How do I make a revision timetable?
- Focus the majority of your effort on topics most likely to come up in the exam and carry the most marks.
- Measure progress based on topic coverage rather than time studied for.
- Adapt your timetable to accommodate for the rate at which you are able to understand and memorise information as time goes by.
Option 1: Go digital. Specifically, use Office Calendar
- A digital calendar is likely to always be with you.
- Flexibility. You can make adjustments neatly and cleanly. Rigid timetables which aren’t adjusted regularly cause stress.
Option 2: Download and use the blank templates.
Figure Out How Much Time You Have To Revise
Are you currently on school holidays and have a set period of time available time before you go back to school?
Is it term time but you want to get some revision done before and after school?
Is it exam season and you’re on study leave?
Do you have an exam timetable which you can use to pace your revision against for each subject?
Whatever category you find yourself in, set a clear deadline so you have something to work towards.
Give yourself just enough time to make your revision goals achievable.
Prioritise Your Subjects/Topics
You need to decide which subjects you currently feel the most and least confident about.
The best way to do this is to make a list. Write the subjects you’re weakest at towards the top and those where you’re strongest towards the bottom. Give each of them a number as a reminder for when you input them into your timetable. S
When you’re making this list take into account a couple of other factors such as:
- The amount of material to be learned within each subject.
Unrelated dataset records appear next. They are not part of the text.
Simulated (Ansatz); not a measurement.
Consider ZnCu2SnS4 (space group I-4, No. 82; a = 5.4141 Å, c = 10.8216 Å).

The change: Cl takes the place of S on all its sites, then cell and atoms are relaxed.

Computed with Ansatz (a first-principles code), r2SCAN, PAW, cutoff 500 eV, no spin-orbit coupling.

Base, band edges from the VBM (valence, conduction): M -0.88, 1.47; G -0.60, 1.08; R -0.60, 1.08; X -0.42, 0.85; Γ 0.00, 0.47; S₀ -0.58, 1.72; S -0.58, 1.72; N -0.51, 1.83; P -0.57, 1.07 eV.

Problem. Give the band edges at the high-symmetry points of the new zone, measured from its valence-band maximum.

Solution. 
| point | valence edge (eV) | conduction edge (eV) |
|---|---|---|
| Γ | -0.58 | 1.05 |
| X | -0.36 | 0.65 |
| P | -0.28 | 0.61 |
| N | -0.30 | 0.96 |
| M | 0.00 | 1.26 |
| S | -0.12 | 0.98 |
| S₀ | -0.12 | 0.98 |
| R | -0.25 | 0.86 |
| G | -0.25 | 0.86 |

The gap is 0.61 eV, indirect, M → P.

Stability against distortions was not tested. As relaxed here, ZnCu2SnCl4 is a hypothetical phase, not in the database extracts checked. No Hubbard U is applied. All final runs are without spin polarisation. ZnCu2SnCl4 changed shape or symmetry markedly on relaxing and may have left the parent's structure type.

- The order of your exam timetable (if you have it already). You’re going to have more time to revise some subjects than others based on where they are positioned within your exam timetable.
- What your grades currently look like – for example, if your Physics grade is rock bottom, you might want to prioritise it above the class you’ve already got 60% in through nailing the coursework (if applicable).
Break Subjects Into Topics and allocate 30 Minute Time Slots To Revise
Allocate 30 minute time slots to study each topic. Here’s the workflow you need to follow when scheduling your sessions:
Position topics you’re likely to find challenging when you know you tend to work best in the day.
Use colours to differentiate subjects from one another in your calendar and make sure you write the subject and topic you need to revise
Find a balance between topics you’re less familiar with and those which you think you’ll be able to get through quickly.
Leave a few time slots blank towards the end of the day for some rapid reviews and testing.
Why 30 minutes?
The reason for this time frame is it breaks the day up more so we have the chance to vary what we’re revising in each session. There are three benefits to this:
Revision becomes less monotonous and slightly more interesting.
Time distortion: smaller chunks of time add the helpful illusion that we’re doing more, this sense of progress can help build positive momentum.
Interleaved practice: cognitive psychologists believe that by varying what we study regularly stronger distinctions and memory associations will be formed between each set of information.
A time goal: it provides a time goal for each session so we are held more accountable to actually revising the topic when we’re at our desk, not day dreaming for some of the time and using the time we’ve studied for as the vanity metric for success which makes us think we know more than we do.
AN IMPORTANT NOTE ON MOMENTUM (NEVER GIVE IT UP)
Just because we’ve allocated 30 minute time slots does not mean you have to stop revising each topic at 30 minutes. In fact, one of the biggest rules about this revision timetable is to never give up your momentum. Don’t take a break just because your timetable said so. Keep working until you start to lose concentration and efficiency, then take a break. Especially when trying to understand difficult concepts freeing up larger extended blocks of time can be the key to unlocking a breakthrough moment.
If one of your 30 minute sessions runs over into the next, adjust things, figure out a new way to make it work in the time you have remaining. Do you now need to cover something you already had a decent understanding of faster than planned? Make decisions on the go.
Momentum and flexibility. Remember this.
What To Do Within Each Revision Session
This is crucial because it ensures you not only understand the information but can remember and recall it too.
Your initial revision sessions are going to involve you taking bullet pointed notes on what you need to learn on A4 sheets of paper and then condensing these bullet points on to flashcards which you can use to test yourself.
Use the memory retention strategies to help you with this.
It’s ok if you find things slow going to begin with or you can’t get into a good working rhythm. You will build some momentum eventually if you persist.
The key is to keep the discipline of revising when you said you were going to on your timetable and aim for a short burst of 30 minutes. Then push on if you’re feeling the momentum. If not, take a short break (5-10 minutes) and then hit the books again. Start with some easier information to get yourself going in each session if you need to.
As time goes by, make adjustments to your timetable to cover information you’re still not totally clear on.